If I'm limited to circa 200us per sample I may be as well using a ...

An ADC conversion takes 104 uS, and you can do it asynchronously. That is, do other stuff in the meantime.

As for your original point, I am staggered that to install something like Windows Vista requires something like one Gigabyte (yes, I'm not joking) of RAM.

http://windows.microsoft.com/en-us/windows-vista/products/system-requirements

So 1 Gb for something that "does nothing". You are getting off lightly with 1084 bytes.

The thing about things like digitalWrite is that it can write to a pin defined by a variable. So straight away it needs a table of pins to port mappings. And per port, bits. But as the others have pointed out, once you have the basic libraries there (and you don't have to use them) the memory usage goes up slowly.

[Reply #16 on:]

An ADC conversion takes 104 uS, and you can do it asynchronously. That is, do other stuff in the meantime.

I looked at the spec for the 328 and it said between 35 and 250us. If I'm working out how fast I can sample a obviously need to take the worst case figure, where did you get 104? Is that an empirical result?

What is the accuracy of the result when running async ? It does not even seem to be included in the spec. All figures are given with the rest of processing shut down. I doubt that they would have provided separate clocks and means to shut down the rest of the chip if it did not make a significant difference.

It makes sense , having the ADC on the same piece of silicon with all the digital circuitry must be a horrendously noisy environment.
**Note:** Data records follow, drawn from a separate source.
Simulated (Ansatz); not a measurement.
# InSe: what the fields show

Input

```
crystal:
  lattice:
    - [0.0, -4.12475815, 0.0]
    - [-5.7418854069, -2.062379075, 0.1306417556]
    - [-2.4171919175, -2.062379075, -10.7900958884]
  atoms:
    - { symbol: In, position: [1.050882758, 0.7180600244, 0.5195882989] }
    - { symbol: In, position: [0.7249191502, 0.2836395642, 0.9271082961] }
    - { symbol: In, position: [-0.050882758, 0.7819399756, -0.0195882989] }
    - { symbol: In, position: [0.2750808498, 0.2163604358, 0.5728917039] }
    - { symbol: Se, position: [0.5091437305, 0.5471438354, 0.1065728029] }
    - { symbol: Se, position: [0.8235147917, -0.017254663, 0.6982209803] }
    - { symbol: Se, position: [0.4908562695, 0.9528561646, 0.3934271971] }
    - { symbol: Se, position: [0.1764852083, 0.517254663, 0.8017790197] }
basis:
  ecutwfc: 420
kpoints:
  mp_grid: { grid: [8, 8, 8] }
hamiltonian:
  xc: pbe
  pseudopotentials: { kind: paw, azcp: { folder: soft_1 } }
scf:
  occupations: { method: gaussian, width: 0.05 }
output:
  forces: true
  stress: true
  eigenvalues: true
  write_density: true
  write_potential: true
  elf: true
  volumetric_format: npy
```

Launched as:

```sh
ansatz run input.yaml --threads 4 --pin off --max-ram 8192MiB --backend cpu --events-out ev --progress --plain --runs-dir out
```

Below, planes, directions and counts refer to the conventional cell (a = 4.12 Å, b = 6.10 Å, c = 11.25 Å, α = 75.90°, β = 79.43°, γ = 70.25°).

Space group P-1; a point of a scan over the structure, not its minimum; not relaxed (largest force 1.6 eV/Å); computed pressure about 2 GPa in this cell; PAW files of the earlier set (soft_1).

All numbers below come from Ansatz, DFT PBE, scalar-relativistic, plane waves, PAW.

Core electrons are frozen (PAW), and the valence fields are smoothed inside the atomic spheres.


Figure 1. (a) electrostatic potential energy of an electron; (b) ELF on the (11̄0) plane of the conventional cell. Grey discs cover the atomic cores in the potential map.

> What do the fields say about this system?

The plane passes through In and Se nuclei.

Now the ADC is 10b with 2LSB of error in quiet mode. That's 9 bit accuracy ADC.

If I run async what am I going to get? If they don't even put it in the spec sheet, it seem fair to assume it ain't that good. That may be OK for "fun" projects but it will not give an accurate enough result for what I need.

I will have to see if I can work with 5-10 kSps but it's about on order of magnitude below what I had originally intended.

Could you clarify the 104us ? Thanks.

[Reply #17 on:]

If I run async what am I going to get?

I don't know anything about the accuracy of ADCs, but the accuracy of running it async is the same as running it with the analogRead function, since analogRead doesn't sleep the chip. It just goes into a busy wait.

[Reply #18 on:]

If I'm working out how fast I can sample a obviously need to take the worst case figure, where did you get 104?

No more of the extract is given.